As the global economy continues to grapple with the aftershocks of the European and U.S. crises, all eyes are on the outlook for the world's second-largest economy.
China is expected to maintain prudent monetary and proactive fiscal policy next year. Policies are expected to be fine-tuned as needed, in accordance with the changing needs of the economy.
China’s central government announced it would maintain its proactive fiscal policy and prudent monetary policy in 2012. It notes though, those policies will be fine-tuned when needed. And that may very well be the case in the new year. The world’s second-biggest economy faces headwinds from the lingering European debt crisis, and a cooling property market at home. All this may prompt the government to ease monetary policy further, to sustain growth.

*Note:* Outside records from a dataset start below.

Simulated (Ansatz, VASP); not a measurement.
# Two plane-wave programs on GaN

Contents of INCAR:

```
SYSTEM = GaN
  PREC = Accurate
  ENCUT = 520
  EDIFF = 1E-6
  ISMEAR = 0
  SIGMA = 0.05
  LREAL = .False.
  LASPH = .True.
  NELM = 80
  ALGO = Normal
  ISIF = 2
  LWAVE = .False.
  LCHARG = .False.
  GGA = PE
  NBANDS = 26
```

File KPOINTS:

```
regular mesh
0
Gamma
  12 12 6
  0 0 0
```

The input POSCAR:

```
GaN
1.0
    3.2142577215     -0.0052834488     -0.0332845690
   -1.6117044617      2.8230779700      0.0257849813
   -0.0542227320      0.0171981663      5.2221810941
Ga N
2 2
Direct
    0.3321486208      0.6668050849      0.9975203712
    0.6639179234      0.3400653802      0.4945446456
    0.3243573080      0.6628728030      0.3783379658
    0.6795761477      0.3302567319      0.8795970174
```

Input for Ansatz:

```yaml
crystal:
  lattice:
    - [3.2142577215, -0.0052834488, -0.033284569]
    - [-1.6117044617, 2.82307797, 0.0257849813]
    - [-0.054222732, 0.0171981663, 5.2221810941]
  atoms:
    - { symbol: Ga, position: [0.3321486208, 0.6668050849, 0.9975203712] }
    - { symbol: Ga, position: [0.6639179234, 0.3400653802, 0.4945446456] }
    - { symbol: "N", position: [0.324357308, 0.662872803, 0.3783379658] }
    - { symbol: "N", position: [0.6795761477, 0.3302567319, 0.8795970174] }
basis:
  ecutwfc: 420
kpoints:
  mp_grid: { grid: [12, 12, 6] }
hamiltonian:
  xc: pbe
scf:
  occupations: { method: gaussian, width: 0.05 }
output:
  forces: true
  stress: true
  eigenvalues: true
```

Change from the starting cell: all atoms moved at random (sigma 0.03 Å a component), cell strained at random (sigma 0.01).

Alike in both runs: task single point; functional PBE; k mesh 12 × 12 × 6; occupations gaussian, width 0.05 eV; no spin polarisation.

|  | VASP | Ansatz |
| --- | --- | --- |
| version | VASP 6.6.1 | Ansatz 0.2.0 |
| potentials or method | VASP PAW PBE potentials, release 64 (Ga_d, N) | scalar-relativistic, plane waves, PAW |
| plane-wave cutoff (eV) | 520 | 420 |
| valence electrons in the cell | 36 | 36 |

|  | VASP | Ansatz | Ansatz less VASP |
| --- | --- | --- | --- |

Li Yang, deputy director of Chinese Academy of Social Sciences said: "It’s the same wording in terms of the "prudent" monetary policy, but we will see adjustments in terms of perspective, emphasis, flexibility and even direction for the next year. In fact, we’ve already seen minor adjustment over the past two months."
China switched to its "prudent" monetary policy at the end of 2010, from a "moderately loose" stance during 2010. It was a prelude the country’s campaign this year to bring down inflation and curb housing prices.
The People’s Bank of China last month cut the reserve requirement ratio for banks, for the first time since 2008. That’s freed up cash to support economic expansion as Europe’s debt crisis dampens overseas demand and the domestic property market slows.
Housing prices in most Chinese cities have fallen, as government policies aimed at cooling the property market start to take effect. Figures show that new home prices in 49 out of 70 Chinese cities dropped in November.
The central bank had hiked reserve ratios to a record high, to prevent excess lending from creating asset bubbles and stoking inflation. China’s inflation cooled to the slowest pace in 14 months in November.
Ba Shusong with State Council’s Development Research Center said: “The "prudent" monetary policy in 2011 was targeted at inflation. But the "prudent" policy in 2012 might promote structural adjustments in order to maintain stable economic growth. So, the emphasis has changed."
China’s economy expanded 9.1 percent in the third quarter, slowing from 9.5 percent in the previous three months. Inflation eased to a 14-month low of 4.2 percent last month, from a three-year high of 6.5 percent in July. Export growth also slowed to the weakest pace since 2009 in November.
Meanwhile, the proactive fiscal policy stance has been in effect for several years, and is seen by analysts as indicating a mildly stimulative fiscal policy with moderate budget deficits.
Looking ahead, China is hoping to balance efforts to ensure stable and relatively fast economic growth, while adjusting the economic structure and regulating inflationary expectations next year.